They were India's golden couple of the 1920s and 1930s, two beautiful people who cut a wildly glamorous dash across the globe, being photographed by Man Ray and sipping cocktails with Hollywood stars.
The extraordinary lives and impeccable taste of the Maharajah of Indore and his maharani, Sanyogita Devi, are celebrated in a spectacular new exhibition at the Museum of Decorative Arts in Paris.
With the clouds of World War II darkening over Europe, the pair created a gem of an avant-garde palace on the Malwa Plateau in the heart of India.
An oasis of understated but dazzling modernist luxury, it was furnished with pieces by Eileen Gray, Le Corbusier and Pierre Jeanneret among others, with art by Brancusi.
The first building in the subcontinent to have air conditioning, it also had a ballroom where the couple could do the foxtrot to the jazz-loving maharajah's collection of 100,000 records.
The aesthete prince commissioned the young German architect Eckart Muthesius to create his dream of the future.
Together the two men combed the salesrooms and artist studios of Paris and Berlin with art advisor Henri-Pierre Roche -- author of the novel "Jules and Jim" -- to find the works to fill it.

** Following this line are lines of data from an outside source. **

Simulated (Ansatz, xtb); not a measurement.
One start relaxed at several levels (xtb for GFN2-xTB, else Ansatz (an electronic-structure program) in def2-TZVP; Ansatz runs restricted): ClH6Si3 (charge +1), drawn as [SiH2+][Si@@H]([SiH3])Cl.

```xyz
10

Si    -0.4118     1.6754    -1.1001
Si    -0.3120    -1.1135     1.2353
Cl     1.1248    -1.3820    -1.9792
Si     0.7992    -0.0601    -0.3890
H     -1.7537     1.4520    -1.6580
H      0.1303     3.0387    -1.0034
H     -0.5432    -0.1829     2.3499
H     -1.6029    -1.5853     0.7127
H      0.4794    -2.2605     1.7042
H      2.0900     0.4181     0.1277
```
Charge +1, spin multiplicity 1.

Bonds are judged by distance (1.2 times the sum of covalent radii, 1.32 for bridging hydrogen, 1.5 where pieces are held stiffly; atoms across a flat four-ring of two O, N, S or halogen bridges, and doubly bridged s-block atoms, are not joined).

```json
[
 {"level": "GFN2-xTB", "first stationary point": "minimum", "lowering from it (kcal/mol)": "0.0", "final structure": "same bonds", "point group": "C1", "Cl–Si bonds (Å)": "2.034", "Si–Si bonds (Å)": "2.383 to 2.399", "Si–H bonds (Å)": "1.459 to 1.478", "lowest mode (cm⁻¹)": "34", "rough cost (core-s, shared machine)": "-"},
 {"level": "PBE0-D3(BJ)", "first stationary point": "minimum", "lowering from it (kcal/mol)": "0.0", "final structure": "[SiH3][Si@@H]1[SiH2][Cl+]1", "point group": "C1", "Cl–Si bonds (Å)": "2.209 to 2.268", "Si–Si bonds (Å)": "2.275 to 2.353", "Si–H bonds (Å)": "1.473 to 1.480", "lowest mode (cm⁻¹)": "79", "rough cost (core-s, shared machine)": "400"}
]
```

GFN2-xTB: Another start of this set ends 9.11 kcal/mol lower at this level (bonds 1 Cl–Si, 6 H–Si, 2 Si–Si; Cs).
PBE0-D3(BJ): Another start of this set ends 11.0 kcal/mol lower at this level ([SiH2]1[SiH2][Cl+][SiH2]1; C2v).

Muthesius was also asked to kit out the 25-year-old maharajah's sleek new royal train, as well as a barge that was a "vertible floating modernist palace" and do the interiors of his private plane.
He designed, too, a hunting caravan so the prince -- who had come to the throne at 17 -- could stalk tigers in style.
Despite being bound together in an arranged marriage when she was 10 and he only a few years older, and having one foot in the Raj and age-old Indian princely traditions, the pair were a thoroughly modern couple, said the chief curator Olivier Gabet.
The ever elegant maharajah was a "veritable Rudolph Valentino", said Gabet, and few could fail to be charmed by his bright young wife, who shared his interests.
"She was involved in all their projects and was treated as an equal by her husband. In fact, they were quite an exceptional couple," he said.
Man Ray, their guest on the French Riviera, thought the same. He was very taken with the maharani, whom he described as an "exquisite girl in her teens".
"Dressed in the French style, she wore a ring with a huge emerald that the Maharaja had bought her that morning," he later wrote.
Clearly deeply in love, the couple had "a magnetic aura".
In fact they charmed everyone wherever they went, whether filmmaker Cecil B DeMille and actor Gary Cooper in Hollywood, or old world royals like themselves.
Vogue described the maharajah as like a "character from a Visconti film, the last member of a carefree aristocracy, living its final hours in the lap of idle luxury."
The maharajah's artistic adventures pretty much ended with her death, said Gabet, "which shows just what an influence she had."